Do you approve of PPC (in some form) as the future of Amiga?

[Hammer]

We have the problem of endianess http://en.wikipedia.org/wiki/Endianness it is unlikely that amigaos will ever be ported to x86 and boot natively.That thing wont be an amiga.PPC can change the endianess http://en.wikipedia.org/wiki/PowerPC#Endian_modes but i dont think it would be easy to port it to x86.So x86 is definitely out of the question for me.
Also from the same page Endianness and operating systems on architectures
(SNIP)

Read http://emumiga.com/about/

Another reason is, we want Amiga applications to be run as native applications in AROS, or first class citizens, if you like. An Amiga application should be able to talk to the AREXX port of an AROS application, and the other way around. When the Amiga application calls a library, it will automatically be a native AROS library, running some Amiga applications at close to AROS speeds, for instance when using datatypes.

[Hammer]

From http://obligement.free.fr/articles_traduction/itwbarthel_en.php

"The high price of the AmigaOne X1000 seems to be an argument, for lots of amigans, to not buy the machine. A solution to sell lot more copies of AmigaOS could be an x86 version. What is your opinion about that?

In this small market price is always an issue. The kind of power the X1000 provides, for such a small customer base, naturally results in a high price. As things stand today, you cannot make this kind of gear in sufficiently large enough volume to bring down the cost and consequently the price.

I consider the x86 path a pipe dream. AmigaOS has no platform/porting layer: it is hardwired to a big-endian host platform, not just the fundamentals but also its data structures. I would say that the chances to see AmigaOS run on an ARM are much higher than to see it run on an x86 family processor. If you wanted to make it work on an x86 host, you would have to throw out all existing Amiga software designed to run on the 68k platform, much of which is still useful today (I would go so far as saying that it is not just useful, it is necessary). You would have to throw away much of the operating system and replace it.

Even if you were to make all of that happen as part of an x86 port, you would have to make significant sacrifices. I doubt that any of these would result in a viable product."
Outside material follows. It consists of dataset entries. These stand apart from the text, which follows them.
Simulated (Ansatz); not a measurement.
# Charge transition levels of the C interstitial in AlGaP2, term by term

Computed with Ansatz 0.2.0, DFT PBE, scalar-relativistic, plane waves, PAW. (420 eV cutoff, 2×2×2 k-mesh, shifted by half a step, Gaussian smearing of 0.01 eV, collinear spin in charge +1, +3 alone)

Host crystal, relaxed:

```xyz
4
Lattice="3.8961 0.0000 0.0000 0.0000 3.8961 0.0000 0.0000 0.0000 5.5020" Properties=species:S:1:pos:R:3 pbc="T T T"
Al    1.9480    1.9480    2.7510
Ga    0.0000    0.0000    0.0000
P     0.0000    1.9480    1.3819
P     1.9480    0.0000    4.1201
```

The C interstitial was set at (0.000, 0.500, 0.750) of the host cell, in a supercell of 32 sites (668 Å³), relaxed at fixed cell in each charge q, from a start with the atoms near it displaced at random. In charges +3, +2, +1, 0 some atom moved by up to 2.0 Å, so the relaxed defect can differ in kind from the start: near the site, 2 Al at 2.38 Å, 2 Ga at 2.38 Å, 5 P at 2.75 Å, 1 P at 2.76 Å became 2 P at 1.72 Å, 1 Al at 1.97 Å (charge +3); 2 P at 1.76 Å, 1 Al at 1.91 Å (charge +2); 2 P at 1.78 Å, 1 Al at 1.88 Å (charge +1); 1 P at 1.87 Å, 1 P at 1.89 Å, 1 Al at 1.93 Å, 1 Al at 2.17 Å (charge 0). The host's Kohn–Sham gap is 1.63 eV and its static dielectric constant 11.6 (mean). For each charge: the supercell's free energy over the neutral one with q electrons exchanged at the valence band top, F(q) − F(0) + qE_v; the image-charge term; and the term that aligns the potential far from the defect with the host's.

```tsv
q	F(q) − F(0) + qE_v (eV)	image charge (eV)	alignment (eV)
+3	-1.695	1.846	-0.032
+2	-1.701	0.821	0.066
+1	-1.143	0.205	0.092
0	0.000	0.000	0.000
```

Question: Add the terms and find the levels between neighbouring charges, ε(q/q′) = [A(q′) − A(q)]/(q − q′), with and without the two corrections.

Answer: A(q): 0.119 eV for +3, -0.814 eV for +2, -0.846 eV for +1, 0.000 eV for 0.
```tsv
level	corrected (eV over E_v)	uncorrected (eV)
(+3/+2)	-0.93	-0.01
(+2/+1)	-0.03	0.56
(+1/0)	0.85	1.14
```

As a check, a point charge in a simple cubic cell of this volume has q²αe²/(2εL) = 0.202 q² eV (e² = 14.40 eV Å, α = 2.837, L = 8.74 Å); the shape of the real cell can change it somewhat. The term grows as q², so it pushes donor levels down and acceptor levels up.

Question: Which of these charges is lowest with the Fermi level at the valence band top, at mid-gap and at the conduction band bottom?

Read http://emumiga.com/about/

[Hammer]

Reading through a few comments on here.  As far as I understood it PPC has a smaller instruction set than x86 and like for like will run much faster than an x86.

PowerPC G3 has more instructions than Pentium II i.e. refer to http://arstechnica.com/cpu/4q99/risc-cisc/rvc-5.html

---
From http://en.wikipedia.org/wiki/Reduced_instruction_set_computing

A common misunderstanding of the phrase "reduced instruction set computer" is the mistaken idea that instructions are simply eliminated, resulting in a smaller set of instructions. In fact, over the years, RISC instruction sets have grown in size, and today many of them have a larger set of instructions than many CISC CPUs.[6][7] Some RISC processors such as the INMOS Transputer have instruction sets as large as, say, the CISC IBM System/370; and conversely, the DEC PDP-8 – clearly a CISC CPU because many of its instructions involve multiple memory accesses – has only 8 basic instructions, plus a few extended instructions.

The term "reduced" in that phrase was intended to describe the fact that the amount of work any single instruction accomplishes is reduced – at most a single data memory cycle – compared to the "complex instructions" of CISC CPUs that may require dozens of data memory cycles in order to execute a single instruction.[8] In particular, RISC processors typically have separate instructions for I/O and data processing; as a consequence, industry observers have started using the terms "register-register" or "load-store" to describe RISC processors.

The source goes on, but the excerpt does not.